Thursday, June 15, 2023

The Respiratory Lotus

Motifs and Metaphors of the Puranas: the Respiratory Lotus. The authors of the Puranas translocated the entire world into the respiratory system of man. The bronchial tree was compared to a lotus.

The bronchial tree is represented through a variety of depictions. One of the most famous among these, ever-present in painting and sculpture, is the lotus. According to the Bhagavata, the earth is like a lotus and its islands (dvipas) are regarded as its different compartments (kosas). Jambudvipa is said to be the innermost compartment of this earth-lotus.

The different portions of the bronchial tree are compared to  the different parts of a lotus.



A lotus has an innermost compartment consisting of the pericarp (karnika) and the filaments and in the bronchial lotus this central part corresponds to the primary bronchus and the bronchi “surrounding” it. This portion probably extends to the zone of the segmental bronchi. After this come the layers of petals. Each level of branching of the airways following the central portion would indicate a kosa and the individual bronchi within a level would stand for the petals.



Now as the bronchi are also imagined as mountains in the metaphorical world of the Puranas, the primary bronchus, the pericarp of this earth-lotus, is also a (great) mountain. It is Mt. Meru, the most exalted among mountains. The abode of Brahma, the primary neural controller of the respiratory tree, is on the top of this mountain. But as the bronchial tree is also a lotus, the connoisseurs of Puranic art would at the same time find Brahma seated on the pericarp of a lotus, due to this simultaneity of metaphor.
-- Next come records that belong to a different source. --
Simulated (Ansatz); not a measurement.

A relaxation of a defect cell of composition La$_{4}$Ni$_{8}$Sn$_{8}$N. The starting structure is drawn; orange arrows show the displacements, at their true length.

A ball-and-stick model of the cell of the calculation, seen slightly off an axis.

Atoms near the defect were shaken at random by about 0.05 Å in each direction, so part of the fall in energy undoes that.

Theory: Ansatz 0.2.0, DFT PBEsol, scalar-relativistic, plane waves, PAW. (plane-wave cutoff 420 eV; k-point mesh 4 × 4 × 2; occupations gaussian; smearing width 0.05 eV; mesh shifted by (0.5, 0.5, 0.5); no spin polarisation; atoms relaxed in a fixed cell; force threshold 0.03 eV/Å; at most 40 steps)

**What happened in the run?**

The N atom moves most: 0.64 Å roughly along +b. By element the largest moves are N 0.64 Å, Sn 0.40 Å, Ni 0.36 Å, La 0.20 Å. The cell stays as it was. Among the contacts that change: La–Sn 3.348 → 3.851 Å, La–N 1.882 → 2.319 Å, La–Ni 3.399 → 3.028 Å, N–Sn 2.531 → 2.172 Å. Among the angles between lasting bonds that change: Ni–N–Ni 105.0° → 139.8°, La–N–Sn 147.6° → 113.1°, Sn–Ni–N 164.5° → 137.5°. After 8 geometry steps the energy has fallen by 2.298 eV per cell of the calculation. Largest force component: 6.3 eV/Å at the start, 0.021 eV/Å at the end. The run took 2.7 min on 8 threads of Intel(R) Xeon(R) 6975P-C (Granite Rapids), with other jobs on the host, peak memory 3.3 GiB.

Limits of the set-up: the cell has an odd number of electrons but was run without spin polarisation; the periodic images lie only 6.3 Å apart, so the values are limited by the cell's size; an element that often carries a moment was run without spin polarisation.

In Puranic paintings Brahma is seen seated atop the pericarp of a lotus. This lotus is the bronchial tree and its pericarp is the primary bronchus.


One other observation is that, although Jambudvipa is said to be the innermost compartment, the four zones (
varsas) of Bharata, Uttara Kuru, Bhadrasva and Ketumala included in this dvipa do not really fall into this compartment.
These four are said to be (Vayu Purana) the four petals of the earth-lotus, lying outside the mountains of boundary. But as we have seen, the innermost kosa would not contain any petal.Therefore we may have a slightly expanded definition of Jambudvipa in which it consists of two compartments, the innermost (petal-less) one and the layer of (four) petals immediately surrounding it.